Worst Day on the Job: When Clio co-founder Jack Newton said no to a major investor

It was a tough call to make during The Great Recession

Clio CEO Jack Newton says he’s had more than one bad day at work. But he will never forget the moment in 2008 when he and his co-founder Rian Gauvreau turned away the only investor interested in supporting their Burnaby-based company—in the middle of a global financial crisis. The decision was tough but necessary, Newton stresses, because it helped the legaltech firm become a “1,000-person organization with the most widely used legal practice management system in the world.” Looking back, Newton not only credits Clio’s scrappy start for its current success, he also makes a case for why downturns can be the best time for entrepreneurs to start a business.

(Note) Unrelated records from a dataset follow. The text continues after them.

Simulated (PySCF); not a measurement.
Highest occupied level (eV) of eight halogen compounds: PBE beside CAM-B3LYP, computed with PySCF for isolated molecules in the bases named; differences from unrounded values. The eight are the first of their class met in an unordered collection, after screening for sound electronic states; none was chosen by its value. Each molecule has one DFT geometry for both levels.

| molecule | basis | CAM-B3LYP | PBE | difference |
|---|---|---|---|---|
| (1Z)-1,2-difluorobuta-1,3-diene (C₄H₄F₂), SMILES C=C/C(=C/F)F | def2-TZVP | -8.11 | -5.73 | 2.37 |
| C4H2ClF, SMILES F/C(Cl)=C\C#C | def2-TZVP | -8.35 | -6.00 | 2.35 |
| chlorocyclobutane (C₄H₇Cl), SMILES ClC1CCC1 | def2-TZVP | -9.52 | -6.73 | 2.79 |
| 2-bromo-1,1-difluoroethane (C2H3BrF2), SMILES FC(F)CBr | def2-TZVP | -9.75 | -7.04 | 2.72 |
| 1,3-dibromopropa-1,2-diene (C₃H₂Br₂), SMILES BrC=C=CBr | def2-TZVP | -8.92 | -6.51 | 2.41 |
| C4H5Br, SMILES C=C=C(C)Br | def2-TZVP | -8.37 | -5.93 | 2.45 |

As told to Rushmila Rahman

The cover of The Economist at that time, while we were fundraising, was a picture of all the major logos of the big banks circling a drain. The headline on the cover was, “When will it end?” And I thought: Here’s the moment we chose to raise funding.

It was mid-2008. We’d launched the  Clio product; we had some early traction and $100,000 of friend and family money that we’d raised and were quickly running out of.

That day, I got a call from the last angel we were trying to raise money from for our very first financing round. We wouldn’t be able to make payroll if we didn’t get this funding round closed. But he came back to us wanting to modify the previous term sheet he’d submitted in such an aggressive way that we’d be taking on twice as much dilution as the prior term sheet had anticipated, while granting a number of very significant control provisions as part of that investment. We had to make the difficult decision to say no, which was almost worse than hearing no.

Frankly, we’re back in this kind of environment, where investors are significantly modifying the terms under which they’re willing to invest in a startup. If Rian and I had said yes, we’d be setting both Clio and ourselves up for failure.

I took another mortgage out on my house, and we were financing the company through credit cards and every form of debt we could get to. We did not have any room for excess or investments: whether it was driving down to Seattle to get cheaper airfares to U.S. destinations or returning a Mac to the Apple store after a trade show to get a free rental, we were very scrappy in the early days of Clio. We just had such limited resources.

When I think about what some of those challenging times provided the company as an advantage, there’s a level of that same scrappiness existing in Clio today because our initial fundraising round was not done in the kind of environment that we had in 2021, for example, where capital was free-flowing. When you look at companies that raise money in those environments, they often make poor decisions around managing their cash and focusing on the customer. What that experience in 2008 helped me with was focusing our energy on achieving product-market fit… I think the true test of achieving that is when somebody is willing to hand over their credit card in exchange for your product.

That day of saying no to the usurious demands of an investor who knew they had negotiating power—I look at that as a formative day in terms of the culture we’ve got at Clio today. We really try to grow in an efficient way. We’ve never embraced this “grow at all costs” kind of mindset that I think many companies have pursued over the last 5 to 10 years.

You can’t control when you’re raising money, but one of my takeaway learnings from that time is that a recession or a downturn is actually an amazing time to start a company. I think it puts a lot of very positive constraints on your business. Hiring great talent is easier. The cultural norms you set in building a company in a downturn are long-term advantages.

It’s interesting: [venture capitalist and entrepreneur] Chamath Palihapitiya of Social Capital produced a long-term graph showing that many of the transformative generational tech companies that lead in the marketplace today, whether it’s Microsoft or Google or Apple or Adobe, were all created in economic downturns, in tougher economic climates, in high interest­ rate environments. So there’s reason to believe—and it’s supported by data—that it’s actually a great time to build.

This interview has been edited and condensed.